Hong Kong stocks slide from 3-week high before China trade report with forecasts showing shrinking exports and imports

Hong Kong stocks slide from 3-week high before China trade report with forecasts showing shrinking exports and imports

Hong Kong stocks dropped from a three-week high before a government report that may show China’s exports slumped for a sixth consecutive month in October.

The Hang Seng Index fell 1 per cent to 17,790.94 as of 9.58am local time. The Tech Index lost 0.8 per cent and the Shanghai Composite Index retreated 0.4 per cent.

Sportswear maker Li Ning tumbled 4.6 per cent to HK$26.15, Alibaba Group dropped 0.1 per cent to HK$84.75 and its e-commerce rival JD.com lost 0.7 per cent to HK$106.30.

China’s overseas shipments probably dropped 3.5 per cent from a year earlier, while imports shrank 5 per cent for an eighth month of contraction, according to the consensus forecasts by economists compiled by Bloomberg. The report is due later today.

Stocks surrendered gains after an advance this month on the back of China’s supportive stimulus measures and bets on an imminent end to interest-rate increases in the US. Premier Li Qiang said on Sunday that China would further relax policies and boost imports to seek better ties with major trading partners.

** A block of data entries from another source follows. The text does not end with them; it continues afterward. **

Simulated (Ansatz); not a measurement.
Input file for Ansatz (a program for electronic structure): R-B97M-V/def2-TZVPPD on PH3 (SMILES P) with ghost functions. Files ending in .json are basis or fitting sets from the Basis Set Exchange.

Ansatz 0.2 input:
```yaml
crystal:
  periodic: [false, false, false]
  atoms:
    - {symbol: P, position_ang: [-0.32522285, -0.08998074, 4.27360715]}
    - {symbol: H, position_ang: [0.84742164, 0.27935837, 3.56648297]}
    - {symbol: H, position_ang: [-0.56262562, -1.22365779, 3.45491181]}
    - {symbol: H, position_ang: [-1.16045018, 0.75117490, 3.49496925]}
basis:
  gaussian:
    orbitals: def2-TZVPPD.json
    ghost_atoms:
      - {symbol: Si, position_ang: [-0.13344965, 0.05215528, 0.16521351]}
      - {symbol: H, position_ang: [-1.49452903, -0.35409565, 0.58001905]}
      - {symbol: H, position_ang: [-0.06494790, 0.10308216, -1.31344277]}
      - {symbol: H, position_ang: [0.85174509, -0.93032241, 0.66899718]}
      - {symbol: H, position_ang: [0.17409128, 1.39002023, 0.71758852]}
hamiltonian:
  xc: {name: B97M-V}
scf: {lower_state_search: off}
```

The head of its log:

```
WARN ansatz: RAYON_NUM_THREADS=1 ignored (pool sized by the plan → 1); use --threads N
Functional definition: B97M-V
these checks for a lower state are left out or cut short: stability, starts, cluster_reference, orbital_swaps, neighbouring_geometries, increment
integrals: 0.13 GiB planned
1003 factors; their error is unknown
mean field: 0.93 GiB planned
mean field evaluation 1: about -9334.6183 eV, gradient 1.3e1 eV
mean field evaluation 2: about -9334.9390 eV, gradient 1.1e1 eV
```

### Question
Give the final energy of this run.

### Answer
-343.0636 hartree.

Elsewhere, China Vanke added 0.4 per cent to HK$8.18 after the property developer said that its biggest shareholder Shenzhen Metro Group was considering a variety of tools to support the company, including taking over its urban renewal projects and buying its bonds in the open market.

Mega P&C Advanced Materials, a maker of coatings and paints, jumped 88 per cent to 85 yuan on the first day of trading in Shanghai.

Other major Asian markets dropped. Japan’s Nikkei 225 slipped 0.8 per cent, while South Korea’s Kospi retreated 1.9 per cent and Australia’s S&P/ASX200 lost 0.4 per cent.